One headline, at least three possible discussion topics.
From Capitol News Illinois Friday: “Gov. JB Pritzker suspends tax breaks for data center, urges more discussion.”
The first option is balancing facts and quotes from Maggie Daugherty’s reporting (tinyurl.com/CNIdatapause) against Jessie Molloy’s weekend Shaw Local story “Illinois data center fight escalates as state regulation fails and communities push back.“
A second is considering Pritzker’s action in the context of WGLT-FM’s Friday headline: “Trump administration blocks wind farm development in Illinois and across the nation” (tinyurl.com/WGLTwindfarms) to explore questions of executive authority versus local control.
Here, we’ll stick with the third: using the pause as a reminder that in government, special interest groups should always be expected to fully advocate for their own interests.
The Illinois Manufacturers’ Association released a statement Friday opposing the pause, with President/CEO Mark Denzler acknowledging “balanced regulations are important” but expressing concern about “risking growth, job creation and the next generation of technological breakthroughs” as well as “any policy framework that would inadvertently harm large manufacturers that use large amounts of energy and water to produce the goods that are a part of our everyday lives and help drive our economy.”

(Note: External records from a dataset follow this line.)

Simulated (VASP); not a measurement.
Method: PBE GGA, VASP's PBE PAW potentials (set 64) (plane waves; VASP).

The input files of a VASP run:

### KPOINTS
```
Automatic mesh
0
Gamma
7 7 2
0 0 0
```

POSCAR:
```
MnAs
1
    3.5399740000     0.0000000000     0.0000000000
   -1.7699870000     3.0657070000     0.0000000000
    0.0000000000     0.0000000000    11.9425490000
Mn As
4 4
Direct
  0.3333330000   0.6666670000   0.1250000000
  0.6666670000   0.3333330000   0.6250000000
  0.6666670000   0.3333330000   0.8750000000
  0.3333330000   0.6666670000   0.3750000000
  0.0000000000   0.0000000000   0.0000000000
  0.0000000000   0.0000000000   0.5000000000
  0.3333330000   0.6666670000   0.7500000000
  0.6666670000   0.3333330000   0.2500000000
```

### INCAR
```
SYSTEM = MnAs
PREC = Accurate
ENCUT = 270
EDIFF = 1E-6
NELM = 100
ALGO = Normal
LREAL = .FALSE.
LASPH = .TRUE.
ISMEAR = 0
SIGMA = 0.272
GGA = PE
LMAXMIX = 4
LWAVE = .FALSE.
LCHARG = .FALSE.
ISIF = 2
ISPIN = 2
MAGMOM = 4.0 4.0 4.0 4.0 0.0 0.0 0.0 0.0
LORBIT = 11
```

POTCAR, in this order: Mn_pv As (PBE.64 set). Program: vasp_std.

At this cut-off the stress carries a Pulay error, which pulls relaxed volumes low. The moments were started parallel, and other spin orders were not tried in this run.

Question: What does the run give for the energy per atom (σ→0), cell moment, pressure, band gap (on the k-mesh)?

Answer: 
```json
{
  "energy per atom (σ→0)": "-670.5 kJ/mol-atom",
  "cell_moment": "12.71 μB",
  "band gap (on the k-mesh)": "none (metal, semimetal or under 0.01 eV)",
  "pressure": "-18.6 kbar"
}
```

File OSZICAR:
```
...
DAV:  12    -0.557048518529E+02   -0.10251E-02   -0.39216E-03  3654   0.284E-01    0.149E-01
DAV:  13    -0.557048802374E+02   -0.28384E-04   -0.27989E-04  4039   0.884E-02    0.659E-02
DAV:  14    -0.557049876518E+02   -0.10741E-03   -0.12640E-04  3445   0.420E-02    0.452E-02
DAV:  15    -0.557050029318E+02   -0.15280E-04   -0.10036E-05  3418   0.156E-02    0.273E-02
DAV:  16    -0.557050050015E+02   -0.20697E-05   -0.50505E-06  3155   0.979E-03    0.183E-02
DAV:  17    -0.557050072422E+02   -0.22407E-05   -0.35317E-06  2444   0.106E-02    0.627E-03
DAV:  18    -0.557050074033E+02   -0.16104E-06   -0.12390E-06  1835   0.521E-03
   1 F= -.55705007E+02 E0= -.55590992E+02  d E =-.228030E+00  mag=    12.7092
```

CNI said Climate Jobs Illinois and Illinois AFL-CIO organizers issued a joint statement predicting the pause would “send billions of dollars in investment and thousands of union jobs to Indiana, Kentucky and Ohio – states that sit on the same electrical grid, where those data centers will be built anyway, just without Illinois workers protected by nationally leading labor standards and without the clean energy requirements we’ve collaboratively fought to establish here.”
This is how it should be: these organizations have state purposes and Pritzker’s pause runs counter to those goals. And whether these or other groups align with the governor politically on other issues is and should be irrelevant when that runs headlong into a disagreement.
Similar scenarios play out throughout the year, but especially during the state budgeting process. My inbox was full of releases from groups that typically lean left but had plenty to say about the General Assembly’s funding commitments for certain priorities, notably K-12 and higher education.
Or there’s the strange bedfellows issue of nuclear generation legislation. A few years back, it was pretty easy to find a “Pritzker Sucks” sign in the same yard as a “Save the Nuclear Plants” placard. Those voters only got their desired outcome through red-district legislators collaborating with the ruling Democrats.
In short, it’s not a special interest group’s job to see the big picture. We reserve that challenge for those in elected office who must blend competing concerns into functioning governments.
Much easier written than done, but it’s the job they sought and won.